Finance Minister says there’s a “revolution” in the Portuguese economy

  • ECO News
  • 23 September 2019

The portuguese Finance Minister reacts to INE figures. He says there's a "revolution" in the Portuguese economy, but not everyone has noticed.

The Finance Minister said this Monday that the Portuguese economy is undergoing a “revolution,” arguing that private and public consumption have lost influence, at the same time as investment and exports have gained importance in the wealth produced. Mário Centeno thus reacted to the figures published this Monday by the National Statistics Institute (INE), which revised economic growth upwards. “We are growing above Spain since 2017,” he said from Porto at a press conference.

“Portugal is today, with the exception of Ireland, the fastest growing country in pre-enlargement Europe,” said the minister on the day INE showed that the economy grew 3.5% in 2017, instead of 2.8%, and 2.4% in 2018, instead of 2.1%. The ruler spoke of  a “small revolution of growth,” in which GDP per capita grew “always above 4%” and with income growing 4.4%.

Mário Centeno adds that, “between 2014 and 2018, the structure of the economy has changed. “Public and private consumption have reduced their weight in the GDP structure in Portugal – they weigh 3 percentage points less between 2014 and 2018. On the other hand, investment and exports gained influence in GDP”, says Centeno, calculating that the weight of these components in GDP increased “six percentage points”. According to the minister, exports and investment “had never before represented so much in economic activity”.

“This is a revolution that many have not realized,” he concluded, after recalling that during the legislature he defended several times that GDP was underestimated.

Mário Centeno also rejected the idea that the Portuguese external accounts are getting worse. “Two-thirds of the increase in imports is due to increased investment,” he said, adding that “the deterioration in the balance of goods is due to increased imports of investment goods. “This is a virtuous sign,” he argued, stressing that “if we count all the components of the external balance we have in 2018 a surplus equal to that of 2015.

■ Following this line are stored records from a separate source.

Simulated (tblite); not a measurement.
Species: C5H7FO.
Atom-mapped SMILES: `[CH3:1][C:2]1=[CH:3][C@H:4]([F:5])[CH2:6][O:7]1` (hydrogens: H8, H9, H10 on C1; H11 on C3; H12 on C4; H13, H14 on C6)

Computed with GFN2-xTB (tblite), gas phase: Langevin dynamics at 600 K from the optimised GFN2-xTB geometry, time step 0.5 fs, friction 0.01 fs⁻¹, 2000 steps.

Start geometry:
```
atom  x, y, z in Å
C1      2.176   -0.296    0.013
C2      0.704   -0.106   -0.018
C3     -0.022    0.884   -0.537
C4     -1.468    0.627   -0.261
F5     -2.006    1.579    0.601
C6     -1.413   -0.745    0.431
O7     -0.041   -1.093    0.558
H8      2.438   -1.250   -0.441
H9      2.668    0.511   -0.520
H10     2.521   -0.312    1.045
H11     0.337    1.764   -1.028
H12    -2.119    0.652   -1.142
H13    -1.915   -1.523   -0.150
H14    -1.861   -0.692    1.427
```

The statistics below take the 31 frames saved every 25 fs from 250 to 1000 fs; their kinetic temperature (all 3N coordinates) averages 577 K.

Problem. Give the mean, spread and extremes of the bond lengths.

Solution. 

The minister also said that the deficit of 0.8% of GDP in the first half of the year is “in line” with what was expected. In the information that INE reported this Monday to Brussels it is assumed the target of the GDP deficit of 0.2% for the year as a whole, despite the improvement in public accounts last year. The INE revised downwards the deficit from 2018 by a tenth to 0.4% compared to the report published in March.